1.It’s never too early to engage your translation partner.

Although the translations aren’t required for submission or review until fairly late in the overall process, it is best practice to begin translation using the Day 121 versions of the English files. At this stage, the files are mature enough that significant rewrites are unlikely, and completing initial translations across all languages in a non-rushed manner is prudent. From that point, each opinion and review stage will require that the translations receive minor updates, both to the English source file and to the translations themselves by local authorities. This is easily accomplished during the tight windows for edits within the submission timeline. In order to be fully engaged with a translation provider and ready to work by D121, it is imperative to begin planning conversations with translation partners by the D120 clock stop period at the latest.

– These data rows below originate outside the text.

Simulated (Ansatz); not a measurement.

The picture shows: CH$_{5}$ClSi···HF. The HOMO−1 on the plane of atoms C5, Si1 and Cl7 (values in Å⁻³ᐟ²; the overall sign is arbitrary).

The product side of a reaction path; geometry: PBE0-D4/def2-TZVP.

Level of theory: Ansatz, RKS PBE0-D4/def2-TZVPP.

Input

2.Develop a review strategy.

Depending on your company’s geographic footprint and resources, you may wish to have an internal translation review using local regulatory staff. While it is not a requirement to conduct an internal review, many organisations choose to, given the importance of the MAA process to their commercial goals. Some companies with larger resources choose to review all languages, others review only a few languages, and some do not review at all. When operating under urgent timelines with sensitive content, an efficient review process will ensure maximum value-add from your reviewers with a minimal investment of their time. There is no “one-size-fits-all” approach to linguistic review of the translations, but speaking with your translation partner can help you identify the approach that will be the most efficient fit in each case.

3.Establish a process for artwork.

Working toward commercialisation inevitably includes creative content like a folding PIL and artwork for the labeling/packaging itself. Many sponsors engage with a creative agency on launch material creation, which often includes label schematics created in programs like InDesign. From there, your translation partner will receive the English design files—fonts, graphics, colors, templates—either from the agency or from you directly. Approved translations from the final SmPC Annex IV & PIL should be inserted into these templates.

With any project, translation-related or not, clear communication is key. And this applies to all aspects of partnership: open lines without the fear of asking questions, full transparency into pricing (particularly in regard to revisions), insight into resourcing, and a plan for review. Once you have selected a language services provider, the mutual goal should be to move away from client-vendor mentality, and move toward becoming extensions of the same team working toward the same goal. To learn more about establishing a partnership with TransPerfect’s labeling team, please reach out to and we’d be happy to discuss your upcoming submissions or lend ideas for best practices.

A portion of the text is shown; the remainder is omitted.